Scott Cruse sent a letter of resignation to Public Defender Commission Chairman Richard “Fritz” Gillespie Nov. 16, less than three months after Cruse was hired.
Cruse said he was asked to solve a budget crisis the office leadership had ignored for over a year, but wasn’t given the authority to implement any changes.
“I have observed a business-as-usual attitude, stalling and outright defiance toward any effort to save money by some program managers,” Cruse wrote in his resignation letter. “I face palpable resistance daily from some program managers” as well as public defenders who believe the budget-cutting efforts would mean the end of services for poor clients “and thus resist any effort to address the shortfall,” he wrote.
Gillespie followed with his resignation from the commission Tuesday.
“I anticipated I would be working in the background supporting a new face and voice for the Office of the State Public Defender before the Legislature,” Gillespie wrote in his letter to Gov. Steve Bullock. Gillespie said he did not have the energy to represent the office during the upcoming legislative session.

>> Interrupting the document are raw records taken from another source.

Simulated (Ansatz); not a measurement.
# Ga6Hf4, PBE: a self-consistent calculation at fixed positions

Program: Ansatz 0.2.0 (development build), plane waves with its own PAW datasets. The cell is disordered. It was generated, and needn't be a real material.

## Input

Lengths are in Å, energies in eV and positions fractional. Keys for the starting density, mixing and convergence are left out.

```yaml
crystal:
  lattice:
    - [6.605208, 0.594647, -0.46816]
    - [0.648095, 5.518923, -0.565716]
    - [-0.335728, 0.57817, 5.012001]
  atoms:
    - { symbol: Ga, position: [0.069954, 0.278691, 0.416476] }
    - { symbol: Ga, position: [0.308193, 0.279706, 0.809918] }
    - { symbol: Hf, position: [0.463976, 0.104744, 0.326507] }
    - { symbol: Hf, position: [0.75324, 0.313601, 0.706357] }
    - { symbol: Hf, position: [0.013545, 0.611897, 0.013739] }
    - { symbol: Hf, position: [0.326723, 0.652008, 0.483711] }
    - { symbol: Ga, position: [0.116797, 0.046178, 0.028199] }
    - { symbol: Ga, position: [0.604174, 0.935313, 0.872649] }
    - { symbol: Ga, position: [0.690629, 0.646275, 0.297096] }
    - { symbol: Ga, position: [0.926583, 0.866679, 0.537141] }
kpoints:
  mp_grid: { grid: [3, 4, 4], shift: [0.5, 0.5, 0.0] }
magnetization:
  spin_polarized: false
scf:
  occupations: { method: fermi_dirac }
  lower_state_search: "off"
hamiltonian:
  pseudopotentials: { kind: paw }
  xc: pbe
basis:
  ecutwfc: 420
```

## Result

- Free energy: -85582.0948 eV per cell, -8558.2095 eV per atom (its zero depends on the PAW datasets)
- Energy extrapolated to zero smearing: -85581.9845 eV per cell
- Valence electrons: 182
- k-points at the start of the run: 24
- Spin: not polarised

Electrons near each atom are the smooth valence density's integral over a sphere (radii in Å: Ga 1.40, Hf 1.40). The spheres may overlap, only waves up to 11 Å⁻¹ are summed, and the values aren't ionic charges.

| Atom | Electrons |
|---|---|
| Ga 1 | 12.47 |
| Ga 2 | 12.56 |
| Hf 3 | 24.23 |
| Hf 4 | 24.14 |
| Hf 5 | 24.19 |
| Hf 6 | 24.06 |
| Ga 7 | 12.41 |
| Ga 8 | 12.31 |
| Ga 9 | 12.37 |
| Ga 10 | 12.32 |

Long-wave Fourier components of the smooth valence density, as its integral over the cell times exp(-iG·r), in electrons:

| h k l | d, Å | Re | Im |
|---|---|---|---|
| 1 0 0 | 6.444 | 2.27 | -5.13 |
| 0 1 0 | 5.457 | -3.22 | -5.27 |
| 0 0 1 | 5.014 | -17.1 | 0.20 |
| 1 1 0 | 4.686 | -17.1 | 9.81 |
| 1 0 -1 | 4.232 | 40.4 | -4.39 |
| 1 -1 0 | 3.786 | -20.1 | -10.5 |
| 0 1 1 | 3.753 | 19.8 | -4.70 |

The Public Defender Commission had proposed hiring 62 part-time attorneys to handle cases at a rate of between $37 and $48 an hour, rather than contracting out some cases to private attorneys for $62 an hour. The commission said the move would save the office $2.2 million during 2017 fiscal year. It also suggesting ending representation to presumed or unknown fathers in dependent neglect cases, saving the office $1.2 million in the 2017 fiscal year.
Chief Public Defender William Hooks declined to comment to The Associated Press Friday while Bullock could not be reached for comment.